My friend and colleague Hal Roberts is taking on one of the hardest research questions in the space of internet and society – the surveillance of the internet. If surveillance is done in certain ways, it should be invisible to users – a government might be able to read all email by tapping into internet service providers, and this behavior could be entirely invisible. (We’d know about it only through a whistleblower – see Mark Klein and the information he shared about US government wiretaps at AT&T.)
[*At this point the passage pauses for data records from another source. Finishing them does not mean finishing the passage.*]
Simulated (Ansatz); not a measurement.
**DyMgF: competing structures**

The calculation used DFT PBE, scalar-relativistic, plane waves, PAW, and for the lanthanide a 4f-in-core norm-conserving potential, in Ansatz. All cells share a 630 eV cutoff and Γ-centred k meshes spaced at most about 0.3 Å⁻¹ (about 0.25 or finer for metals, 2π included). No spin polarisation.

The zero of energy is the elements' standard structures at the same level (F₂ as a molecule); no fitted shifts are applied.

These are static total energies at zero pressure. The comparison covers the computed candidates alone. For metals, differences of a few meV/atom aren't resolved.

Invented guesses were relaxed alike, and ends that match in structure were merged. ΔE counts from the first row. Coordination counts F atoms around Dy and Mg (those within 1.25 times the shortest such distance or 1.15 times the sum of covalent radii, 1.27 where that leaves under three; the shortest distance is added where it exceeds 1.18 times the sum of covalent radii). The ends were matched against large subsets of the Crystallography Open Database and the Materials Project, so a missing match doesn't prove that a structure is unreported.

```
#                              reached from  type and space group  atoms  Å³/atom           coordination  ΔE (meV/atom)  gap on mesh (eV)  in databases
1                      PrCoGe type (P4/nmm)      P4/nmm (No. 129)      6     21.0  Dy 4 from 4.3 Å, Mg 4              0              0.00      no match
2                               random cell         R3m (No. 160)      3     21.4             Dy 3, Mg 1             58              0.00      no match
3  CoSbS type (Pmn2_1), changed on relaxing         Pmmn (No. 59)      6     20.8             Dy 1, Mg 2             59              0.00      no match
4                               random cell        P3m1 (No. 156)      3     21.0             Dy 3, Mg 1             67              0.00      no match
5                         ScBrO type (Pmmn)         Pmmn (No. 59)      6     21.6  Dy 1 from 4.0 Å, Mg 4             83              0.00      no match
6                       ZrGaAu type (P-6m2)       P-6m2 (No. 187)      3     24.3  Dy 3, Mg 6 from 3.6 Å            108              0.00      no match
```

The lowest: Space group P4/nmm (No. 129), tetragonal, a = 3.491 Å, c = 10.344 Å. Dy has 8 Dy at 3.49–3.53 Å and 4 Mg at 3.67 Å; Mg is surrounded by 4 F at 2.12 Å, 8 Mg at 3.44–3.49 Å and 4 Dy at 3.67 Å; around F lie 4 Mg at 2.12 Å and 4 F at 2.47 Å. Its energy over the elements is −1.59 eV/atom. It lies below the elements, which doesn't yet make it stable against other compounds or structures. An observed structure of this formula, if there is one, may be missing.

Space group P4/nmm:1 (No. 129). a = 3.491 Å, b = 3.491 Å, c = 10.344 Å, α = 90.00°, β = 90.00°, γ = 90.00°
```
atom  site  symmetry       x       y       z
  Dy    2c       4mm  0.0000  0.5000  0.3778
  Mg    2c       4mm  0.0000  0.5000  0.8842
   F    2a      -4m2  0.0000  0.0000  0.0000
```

In absence of the sort of information we might obtain from whistleblowers, studying surveillance means studying what it’s possible for someone to watch, not what watching actually takes place. Colleagues of ours have looked closely at internet architectures to determine what’s possible in terms of surveilling the internet. Where are the points where a government or corporation could monitor large amounts of data? How much data can we monitor using current technology? Is it technically feasible to monitor every packet of data coming into a country like China?
For Hal’s talk at Berkman yesterday, the focus was on less speculative surveillance, and more on a more familiar entity: Google. Hal points out that Google owns two advertising systems – Adwords and DoubleClick – which each account for roughly 35% of the online ad market. In visiting 70% of the websites with ads on them – possibly as much as 50% of all web traffic – the vast majority of users are in situations where Google is able to watch their behavior. The question behind Hal’s talk: “Should you care about this?”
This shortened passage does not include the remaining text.